Thursday, June 20, 2013

Thursday June 20 Now I see my problem!!


This retirement thing is like putting a kid in a candy store.  I love to bake and cook.  This week I am baking for my husband’s summer school class, but it is not a big class, so there are left (planned) overs – like frosted chocolate cherry bars and blond brownies.  Yesterday, I noticed that there were only two slices of bread left.  No car to run to the store til night, and Jim is pretty exhausted after teaching on his feet all day. AND, I found packets of yeast in the drawer.  Though it has been many years since I baked bread, it didn’t turn out all that bad. I found some strawberry freezer jam and there is not much better than toasted homemade bread and freezer jam.  Well, you get the picture.
Anyway this morning as I was having my quiet hour, it struck me how happy I was, there in my new office, surrounded by books I love, a beverage at hand, couple versions of my Bible and paper to write on.  As I looked around, I became aware of how rich I am.  No bread, so make some because I can. Cupboards and fridge full. So many clothes I need to store some in other closets…and all my wonderful books. 

I had been reading about Christ’s temptation – we really know very little about those 40 days, and I can scarcely imagine what they were like.  Not only did Christ have no food, but he had no companions, and certainly no things – just wild animals, Mark said.  But Christ persevered, even starving and weakened, thin after forty days of fasting, He resisted Satan’s efforts to destroy Him through temptation. This does come back together…

You see as I looked around my office and at my beloved books, the scent of bread still in the air, the Spirit began to challenge me – with where my affections were placed.  And I am embarrassed to tell you about that conversation. 

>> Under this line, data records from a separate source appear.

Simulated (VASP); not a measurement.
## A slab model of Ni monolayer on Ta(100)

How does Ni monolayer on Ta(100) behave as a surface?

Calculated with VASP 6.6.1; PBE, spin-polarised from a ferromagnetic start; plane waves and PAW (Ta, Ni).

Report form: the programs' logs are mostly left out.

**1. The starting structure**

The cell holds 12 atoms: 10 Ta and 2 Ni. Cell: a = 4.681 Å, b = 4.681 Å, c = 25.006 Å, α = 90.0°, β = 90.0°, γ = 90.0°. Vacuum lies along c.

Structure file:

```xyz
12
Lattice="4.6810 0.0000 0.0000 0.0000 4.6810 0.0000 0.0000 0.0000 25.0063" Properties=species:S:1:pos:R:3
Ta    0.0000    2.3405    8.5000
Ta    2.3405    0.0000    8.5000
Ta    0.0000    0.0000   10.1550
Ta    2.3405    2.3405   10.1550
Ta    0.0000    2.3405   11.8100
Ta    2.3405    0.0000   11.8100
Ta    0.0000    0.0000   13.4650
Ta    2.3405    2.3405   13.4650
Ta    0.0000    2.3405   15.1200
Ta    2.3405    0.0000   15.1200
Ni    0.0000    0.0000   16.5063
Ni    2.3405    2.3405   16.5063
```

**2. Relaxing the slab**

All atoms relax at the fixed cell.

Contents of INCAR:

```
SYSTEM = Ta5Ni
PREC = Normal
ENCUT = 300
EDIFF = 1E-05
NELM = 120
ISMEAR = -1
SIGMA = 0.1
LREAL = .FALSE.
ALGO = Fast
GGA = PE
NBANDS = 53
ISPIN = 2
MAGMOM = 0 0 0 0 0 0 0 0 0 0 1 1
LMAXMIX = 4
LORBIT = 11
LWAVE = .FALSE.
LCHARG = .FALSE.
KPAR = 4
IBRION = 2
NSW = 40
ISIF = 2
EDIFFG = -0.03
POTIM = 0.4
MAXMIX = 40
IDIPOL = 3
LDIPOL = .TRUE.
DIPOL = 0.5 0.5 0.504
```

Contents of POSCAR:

I am a child of parents who were children of the depression – don’t get rid of anything because you could use it….so, although I don’t need all the stuff I have, could I really pass it on, recycle it?  And certainly I left hundreds of books over the last year in the hall for others to pick up, but I still have hundreds.  Do I really need them all? 
And back to the loving to cook and bake – I think I need to find a way to give this all to God.  I need to not cook and bake things that give us temporary pleasure and find the courage to focus more on what we need to eat.  Eating should not be a hobby, a recreational activity.